As my sophomore year nears its final month, I look to a year abroad in Cairo. I want to return fluent in the language that for most of life has fallen on my lips in broken phrases; I want to immerse myself completely in the culture and the people; I want my roots to rise up from underneath a buried existence of an American life. But now I know I am doing it to better understand where my parents come from instead of running from America as if it were a scar, permanently etched in slivers in my skin. I have been coasting through life on the memories of Egypt created from my parents’ stories, puffing up my chest in pride for a country that has become shaded by a cloud of my own romantic imaginings. My memories of the camels in the streets, the marketplaces, Cairo enveloped in a permanent layer of dust and sand are little more than photographs a tourist would take – a cherished testimony of an exotic trip to the orient. It’s time I grew up and learned something of substance.
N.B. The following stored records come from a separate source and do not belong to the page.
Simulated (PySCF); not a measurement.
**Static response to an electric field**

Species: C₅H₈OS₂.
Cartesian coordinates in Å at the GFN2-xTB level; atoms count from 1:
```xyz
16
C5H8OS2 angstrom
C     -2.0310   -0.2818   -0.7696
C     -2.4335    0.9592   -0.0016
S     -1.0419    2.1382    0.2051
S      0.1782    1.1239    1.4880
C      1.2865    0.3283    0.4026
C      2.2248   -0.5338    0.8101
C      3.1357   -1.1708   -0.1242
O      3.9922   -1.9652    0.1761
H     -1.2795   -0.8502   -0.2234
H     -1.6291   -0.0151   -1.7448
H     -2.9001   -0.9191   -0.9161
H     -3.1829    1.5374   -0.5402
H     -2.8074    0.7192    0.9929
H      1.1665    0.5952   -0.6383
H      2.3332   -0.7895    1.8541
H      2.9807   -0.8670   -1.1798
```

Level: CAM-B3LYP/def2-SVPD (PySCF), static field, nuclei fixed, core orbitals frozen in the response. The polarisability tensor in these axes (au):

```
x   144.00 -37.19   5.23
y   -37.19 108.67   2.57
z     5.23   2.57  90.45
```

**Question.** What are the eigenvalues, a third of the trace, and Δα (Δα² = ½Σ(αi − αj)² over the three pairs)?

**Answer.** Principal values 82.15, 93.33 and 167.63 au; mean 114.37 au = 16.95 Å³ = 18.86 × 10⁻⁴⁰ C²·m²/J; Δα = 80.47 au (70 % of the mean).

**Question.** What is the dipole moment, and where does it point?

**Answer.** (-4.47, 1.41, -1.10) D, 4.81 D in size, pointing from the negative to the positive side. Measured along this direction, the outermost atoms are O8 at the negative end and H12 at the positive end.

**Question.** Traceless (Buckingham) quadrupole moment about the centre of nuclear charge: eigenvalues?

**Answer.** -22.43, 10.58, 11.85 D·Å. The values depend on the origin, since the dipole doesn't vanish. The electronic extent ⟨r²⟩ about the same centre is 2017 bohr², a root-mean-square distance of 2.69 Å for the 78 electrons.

For 20 years I have struggled with an identity that should have been clear to me from the very beginning. Like any nation, America has its faults, maybe today more so than in the past. But I find myself planting my feet further and further into its soil in an attempt to reacquaint myself with a country I have abandoned. I look to Egypt and my future experience there with excitement. But, while I may carry with me a few souvenirs proving my travels, I intend to return, a little more knowledgeable, and a lot more American. After all, there’s nothing like Egyptian dust to clear your head.

Yasmine Noujaim is a sophomore in the College. She is the Editorial Page Editor and a member of The Hoya editorial board.